Though Citrus County owns the roads, it does not maintain them.

Homeowners like Martin said they were well aware that they had to pay to pave the roads when they signed the paperwork for their homes.

Martin thought a Municipal Service Benefit Unit (MSBU) would be established between neighbors and the county. Such an agreement would have allowed neighbors to pay for the pavement on their tax bills over the span of ten years.

Homeowners are expected to pay around $6,500 each.

Now, however, they have learned that the price could be a lot higher. According to Citrus County, the neighborhood needs more than just paved roads. It also needs drainage ponds and a stormwater infrastructure, which it also lacks.

“Each homeowner would have to pay $109,000 to get the infrastructure and the paving in,” Martin said.
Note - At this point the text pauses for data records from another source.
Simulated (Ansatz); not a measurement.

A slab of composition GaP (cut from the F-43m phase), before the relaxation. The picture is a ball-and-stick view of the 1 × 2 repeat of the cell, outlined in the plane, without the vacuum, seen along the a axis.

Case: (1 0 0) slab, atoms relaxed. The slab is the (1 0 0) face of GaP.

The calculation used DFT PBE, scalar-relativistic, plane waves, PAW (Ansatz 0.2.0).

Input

That’s a price neighbors are not willing to pay, and Holly Davis — a commissioner who serves as the chair of Citrus County’s Board of County Commissioners — completely understands.

“It would bankrupt a lot of people in this neighborhood, and we’re not willing to do that,” she said.

Davis doesn’t yet have a solution, but she blames Anton Van Usen, who owned the land and sold the lots one by one, and the company that built many of the homes, Van Der Valk Construction.

“I find it shameful,” Davis said. “It should be a delightful, beautiful neighborhood had it been developed correctly.”

Earlier this year, Citrus County commissioners put a pause on building permits for the construction of new homes in Inverness Villages 4.

Davis said that since then, other state agencies have taken action.

In late November, the Florida Department of Environmental Protection filed for an injunction to stop the home building because it alleged Van Der Valk Construction and its partners were doing work on almost 100 lots without proper stormwater permits, and the work caused polluted stormwater to flow into a nearby wetland.

According to documents sent to ABC Action News, the construction team was also charged by the Florida Fish and Wildlife Conservation Commission (FWC) in Aug. 2023 for the destruction or disturbance of multiple gopher tortoise burrows in the subdivision.

In Apr. 2023, Davis made the complaint that initiated the FWC's investigation. Now, she's planning to contact another state agency about the construction work.

“I am just a few days away from sending to Attorney General for the State of Florida, Ashley Moody, a whole packet with a narrative of what’s going on here,” Davis added.

ABC Action News reached out to Van Der Valk Construction for comment but did not hear back.

Anton Van Usen, the man who sold the lots to many of the Inverness Villages 4 homeowners, did respond.

Van Usen said he did nothing wrong by simply selling land he acquired in 2009 as collateral for a loan.

“I want to get my money back,” he said. “I hate it that people suffer now.”

As Van Usen explained, the subdivision was originally platted in 1972. Homes were still being built until the moratorium was established earlier this year.

According to Van Usen, previous county leaders were aware of the problem but chose not to act.

Van Usen himself said he takes no responsibility for the current situation.

“None,” he said. “I don’t know what I did wrong.”

He believes the county can and should do more to fix the drainage problem.

He also said he would give the county a fair price for the acquisition of land that would be required to install drainage ponds.

“I think the solution can only come from multiple lot owners, homeowners, and the county together,” he said.

Meanwhile, Martin isn’t holding her breath. So far, no solution has presented itself.

While she said there is plenty of blame to go around, Martin is most upset with the role Citrus County has played in the debacle. She believes county leaders did not provide proper oversight as dozens of homes were built in the subdivision over the course of decades.

“They issued the permits. They allowed this to happen without the infrastructure and drainage,” Martin said. “The county has a land development code. The builder nor the landowner has followed it.”

For the retired snowbird, her Florida retirement hasn’t been everything she dreamed it would be.

“I know a lot of people that have lost sleep over this,” she said. “There’s an elderly lady that was at a meeting — she just cried her eyes out because she can’t do it mentally, she can’t do it physically, and she can’t do it financially — and she has a new home in here.”

Correction: A previous version of the story said Van Usen acquired the land in the nineteen-seventies. Van Usen said he acquired it in 2009.